“Sex is a key to enter a spirit....Sex is like a dream when you are awake; I think dreams are collective. Some parts do not belong to yourself.”
The quote is by author Haruki Murakami from an interview he gave a few years ago. I've started this entry with it because there is something compelling in his words, which draw me deeper into some place I cannot name.
That place is where I find myself located now as I struggle to keep with the word count for the National Novel Writing Month. My original idea was to write about something apocalyptic, something about social structures breaking down and the discovery of a hidden species who live in a parallel world to our own (not another dimension, but another habitat niche that currently exists on this one). The idea has since been dominated by a cast of three central characters who are bound together by family and by perception. I am no longer sure where it is heading because the story now seems to be erupting from a part that does not belong to myself. Perhaps I have entered some kind of collective dream?
The act of writing certainly connects me with my life force and with what I essentially believe (as opposed to what I think I ought to believe). My manuscript, however, is not any suitable narrative form. It begins and trails off in diffuse directions. There are too many ideas, too many layers, and all I can do is type out my character's thoughts and attempt to capture a sliver of their inner lives.
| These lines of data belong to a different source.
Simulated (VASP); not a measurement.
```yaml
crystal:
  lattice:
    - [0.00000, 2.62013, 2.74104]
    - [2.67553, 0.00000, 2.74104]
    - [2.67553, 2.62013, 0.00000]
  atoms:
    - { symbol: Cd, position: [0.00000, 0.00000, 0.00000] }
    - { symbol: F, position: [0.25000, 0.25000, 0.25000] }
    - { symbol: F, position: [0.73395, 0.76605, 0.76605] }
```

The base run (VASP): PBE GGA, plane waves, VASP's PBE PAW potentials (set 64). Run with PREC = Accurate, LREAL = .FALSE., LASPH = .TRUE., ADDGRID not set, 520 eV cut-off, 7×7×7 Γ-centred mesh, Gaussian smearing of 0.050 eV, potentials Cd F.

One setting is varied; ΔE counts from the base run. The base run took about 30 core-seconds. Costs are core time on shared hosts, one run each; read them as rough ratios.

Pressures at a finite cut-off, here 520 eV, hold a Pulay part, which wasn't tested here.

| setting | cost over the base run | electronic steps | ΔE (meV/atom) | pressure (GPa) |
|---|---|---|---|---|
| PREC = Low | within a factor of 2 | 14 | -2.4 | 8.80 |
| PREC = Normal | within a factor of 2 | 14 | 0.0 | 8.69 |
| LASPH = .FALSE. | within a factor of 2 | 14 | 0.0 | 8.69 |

But I like the idea of dream time, where all times lines converge and linear time holds no dominion. There all minds can submerge in universal symbols. Of course, there are many who think the idea of some kind of collective unconscious plane is sheer bullshit and should be relegated to the realm of the esoteric. I'm thinking of Sam Harris and his excellent (but weighty) book 'The End of Faith', where he includes Jungian psychology in this category. I'm not so sure Harris' assessment is fair. I think we need some model to explain the creative realm of that exists on the shores of our mysterious psyches. I like to believe that there is still room for the unexplained and perhaps unexplainable. I have to admit, though, that the skeptic in me has serious problems with the idea of surrender. I refer to the surrender to the creative process and the trust required when you happen to be right brained creator like me who can only follow their characters and images into the dark to get a sense of the shape of the story, and not the other way around.
The romantic in me likes to think of these depths as the realms of poets and great artists. Whenever I'm in this frame of mind, I like to believe that we are all deeply connected to realms we can no longer perceive. Our senses have been civlized into obedience. The wildness has been disciplined out of us. There have been so many artistic movements that realized this and tried to break through the patina of the civlized.
In my freewheeling jam here, I question what it means to be civilized. So much horror has been created in the real world in the name of civilization, but I diverge from the point. The point being that perhaps we all are connected in a deeper sense, much like the buddhists believe. We are all part of the net of life. Art, then, is part of this collective dream.
Metafiction attempts, perhaps, to illustrate this point in another way by revealing the artifice of art, but also the interaction of art with life and life with art.
After all, where on earth do characters come from?